The Design for All Research Group at Middlesex University have produced a report called Declaring conformance on web accessibility asking the question: can website accessibility declarations be trusted?

Sadly the conlusion was no, for both self-declared and thirdy-party certifications, confirming the findings of earlier studies. Using a sample of 100 European government and commercial sites claiming accessibility standards conformance, more than 95% were found to have accessibility issues. The study used our automated tool, SortSite, in conjunction with manual testing performed by the accessibility group at the Shaw Trust (see the report for details on methodology).

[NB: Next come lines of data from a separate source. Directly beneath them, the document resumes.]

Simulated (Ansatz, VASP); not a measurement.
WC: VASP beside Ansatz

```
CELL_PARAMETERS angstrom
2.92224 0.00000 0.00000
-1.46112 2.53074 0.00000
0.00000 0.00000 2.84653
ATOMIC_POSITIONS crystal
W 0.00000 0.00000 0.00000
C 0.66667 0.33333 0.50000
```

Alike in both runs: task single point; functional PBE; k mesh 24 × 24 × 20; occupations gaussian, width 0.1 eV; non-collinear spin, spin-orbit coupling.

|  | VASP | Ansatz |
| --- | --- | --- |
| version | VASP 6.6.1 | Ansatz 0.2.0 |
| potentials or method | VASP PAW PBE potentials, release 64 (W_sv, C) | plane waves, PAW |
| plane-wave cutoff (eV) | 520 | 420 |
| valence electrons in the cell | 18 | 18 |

The results on accessibility conformance mirror results we see with sites claiming to be valid HTML. About 30% of sites displaying the W3 "Valid HTML" and "Valid XHTML" badges fail validation. Although false validation claims are a smaller proportion than false accessibility claims, it's more surprising since:

  • the validation test is completely automated so should be easy to run
  • using the W3 "Valid HTML" badge on invalid pages is a breach of the W3's terms of use

In practice ensuring entires sites are accessible and conform to standards is tough to do manually. Even a medium sized site with 10,000 pages takes over 200 days to test manually, assuming an 8 hour working day, and 10 minutes spent testing each page for accessibility and web standards compliance. To underscore this point, the original version of the report was published as an untagged PDF, making it hard to use in a screen reader. A quick run through an accessibility checklist or automated checking tool could have prevented this.